President Donald Trump’s embrace of Saudi Arabia has exposed a foreign policy rift in the Republican Party, as some of his GOP colleagues warn that not punishing the kingdom for its role in killing a U.S.-based columnist will have dangerous consequences.
Many Republicans — even Sens. Lindsey Graham and Rand Paul, who share their views on the matter with the president — have denounced Trump’s decision not to levy harsher penalties on Saudi Crown Prince Mohammed bin Salman over the death and dismemberment of Jamal Khashoggi inside the Saudi Consulate in Istanbul.
Sen. Bob Corker, the Republican chairman of the influential Senate Foreign Relations Committee, said Wednesday he was “astounded” by Trump’s statement and likened it to a press release for Saudi Arabia.

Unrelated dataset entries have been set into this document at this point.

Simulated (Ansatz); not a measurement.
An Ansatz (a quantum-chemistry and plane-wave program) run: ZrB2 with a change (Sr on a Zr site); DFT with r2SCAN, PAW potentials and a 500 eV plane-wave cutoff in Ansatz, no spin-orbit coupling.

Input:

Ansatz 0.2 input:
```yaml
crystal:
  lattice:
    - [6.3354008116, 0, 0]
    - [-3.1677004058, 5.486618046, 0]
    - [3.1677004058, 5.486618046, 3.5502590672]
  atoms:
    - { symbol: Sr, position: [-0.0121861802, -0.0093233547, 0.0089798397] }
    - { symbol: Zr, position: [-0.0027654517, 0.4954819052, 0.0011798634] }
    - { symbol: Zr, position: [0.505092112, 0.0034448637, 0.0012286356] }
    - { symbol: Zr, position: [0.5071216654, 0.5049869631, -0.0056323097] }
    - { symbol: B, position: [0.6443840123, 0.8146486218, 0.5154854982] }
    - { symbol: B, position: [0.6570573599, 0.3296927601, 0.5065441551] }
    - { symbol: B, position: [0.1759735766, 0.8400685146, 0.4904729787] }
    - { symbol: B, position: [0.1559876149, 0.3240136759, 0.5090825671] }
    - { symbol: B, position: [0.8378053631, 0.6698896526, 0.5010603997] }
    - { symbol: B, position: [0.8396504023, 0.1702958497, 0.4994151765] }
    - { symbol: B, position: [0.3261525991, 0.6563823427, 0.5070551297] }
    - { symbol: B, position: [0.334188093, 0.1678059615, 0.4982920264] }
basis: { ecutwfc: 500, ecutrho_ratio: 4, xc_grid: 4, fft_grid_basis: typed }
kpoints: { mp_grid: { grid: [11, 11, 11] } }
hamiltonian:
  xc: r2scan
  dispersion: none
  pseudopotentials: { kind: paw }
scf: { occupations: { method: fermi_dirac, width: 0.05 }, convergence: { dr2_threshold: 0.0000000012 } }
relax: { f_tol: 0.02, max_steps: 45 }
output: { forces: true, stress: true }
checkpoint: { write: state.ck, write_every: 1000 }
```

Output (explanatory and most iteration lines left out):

“It is a delicate situation when we have a long-term ally that we’ve had for decades, but we have a crown prince that I believe ordered the killing of a journalist,” Corker told Chattanooga TV station WTVC in his home state of Tennessee. “We don’t have a smoking gun. Everything points to the fact that he knew about it and directed it.”
Secretary of State Mike Pompeo defended Trump’s decision, saying the U.S. has already placed sanctions on 17 Saudi officials suspected of involvement in the Oct. 2 killing of The Washington Post columnist, who had been critical of the royal family.
“We’ve sanctioned 17 people — some of them very senior in the Saudi government,” Pompeo said Wednesday in a radio interview with KCMO in Kansas City, Missouri. “We are going to make sure that America always stands for human rights.”
Graham, R-S.C., isn’t convinced. “When we lose our moral voice, we lose our strongest asset,” he said.
In his statement Tuesday, Trump argued that punishing Saudi Arabia by “foolishly canceling” Saudi arms deals worth billions of dollars to the U.S. would only benefit Russia and China. Critics, including high-ranking officials in other countries, accused Trump of ignoring human rights and giving Saudi Arabia a pass for economic reasons.
It’s “America First,” Trump said.
That unleashed a tweet Wednesday from Democratic Rep. Tulsi Gabbard of Hawaii who wrote: “Being Saudi Arabia’s bitch is not ‘America First.'”
Trump also said the U.S. needs Saudi Arabia’s help to counter Iran in the region, fight extremism and keep oil prices steady. The U.S., Russia and the Saudis have boosted oil production in anticipation of sharply lower exports from Iran due to U.S. sanctions reinstated after Trump exited the Iran nuclear deal.
Trump publicly thanked Saudi Arabia on Wednesday for plunging oil prices. However, OPEC, the cartel of oil-producing countries, could announce production cuts at its Dec. 6 meeting in Vienna, nudging prices upward.